March 24, 2014
Last night’s episode of Lindsay featured pretty much the same shit as last time only now instead of getting the keys to her apartment Lindsay has to deal with showing up to shooting schedules and UN-packing. Like seriously this whole show is Lindsay packing, unpacking, not showing up to shoot the docu-series, or being yelled at for not showing up to shoot the docu-series. This is what we like to call some seriously riveting shit. NOT. Honestly the only thing keeping me watching is the growing latent anger of personal assistant Matt. At this point, he’s literally going to have to stab Lindsay in the vagina to have made this eight-hour documentary worth my time.
Lindsay unpacks and we find out her idea of decorating her apartment is putting a necklace on her fire alarm. Thankfully she has her
dad’s latest mistress new second assistant to help her with the unpacking of ’10 years’ worth of shit. “I needed a girl to put the necklaces in the right places. Only a girl knows that the Vagisil goes in the right night table.” The deeper we get into this documentary the more I’m starting to get the feeling the Lohans are hoarders.
Lindsay is also very deep when it comes to the feng shui of her apartment: “Sometimes I'll move a book somewhere, and that’s just how I am.”

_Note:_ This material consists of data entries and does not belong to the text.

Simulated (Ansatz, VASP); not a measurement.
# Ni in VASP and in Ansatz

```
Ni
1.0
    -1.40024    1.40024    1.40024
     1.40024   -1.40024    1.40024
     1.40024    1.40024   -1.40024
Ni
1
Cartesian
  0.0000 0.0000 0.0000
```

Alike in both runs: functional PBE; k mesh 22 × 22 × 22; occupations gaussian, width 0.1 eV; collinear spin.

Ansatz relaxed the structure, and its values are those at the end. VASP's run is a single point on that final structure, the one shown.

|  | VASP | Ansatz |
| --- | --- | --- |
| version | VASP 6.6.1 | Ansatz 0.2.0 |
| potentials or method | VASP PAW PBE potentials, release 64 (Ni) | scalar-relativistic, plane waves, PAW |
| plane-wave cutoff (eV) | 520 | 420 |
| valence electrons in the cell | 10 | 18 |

I literally want to yell at my TV screen LINDSAY CAN YOU WEAR A BRA UNDER YOUR TIGHT WHITE SHIRT ON NATIONAL TELEVISION?! Lindsay’s boobs need their own assistant and that assistant is a bra.
What happens in those 5 minutes in the morning and night, Matt? I assume it has something to do you drugging her coffee to make her easier to work with. This episode’s dramatic twist: Will PERSONAL ASSISTANT MATT QUIT?! #IDC
Lindsay’s like my sister in her senior year of high school with this shooting schedule. She’s taking Fridays off.
Lindsay then has lunch with her life coach and expresses her fear of losing her privacy after signing on to do a video reality documentary of her life post sobriety. For some reason Lindsay thinks her sobriety is her business even though she signed a contract agreeing to air her post rehab struggles with all of America. "A guy took a picture of me before I went into a meeting and that made me want to not do the meeting" - most irrational excuse ever.
Silly Lindsay, obviously the only reason anyone wants to watch this documentary where they’re paying for your luxury apartment is so that you do reveal your private parts of your life. You think anyone gives a shit that you like vodka pizza and expensive apartments?
Oprah is then called in to use her master manipulator skills in order to reel Lindsay into showing up for shit. I admire her use of reverse psychology, mixed metaphors, and faux concern in an effort to guilt Lindsay into showing up for shooting.
Oprah to OWN network president: “Maybe there’s not that much going on. Did anyone ever think of that?” - Oprah, most legit thing that’s been said on this documentary.
Oprah then has a sit down with Lindsay where she kindly tells her to cut the shit. She spews out these gems to a zoned out Lindsay who is probably just repeating the words ‘must keep new apartment’ in her head over and over again in an effort to not just bolt out of this sit-down.
“The vultures are ready to pick your bones.” – Oh my God did Oprah just give us a shoutout!?
“I profoundly believe you just don’t have the head intelligence, but you have the heart intelligence.” AKA you're stupid.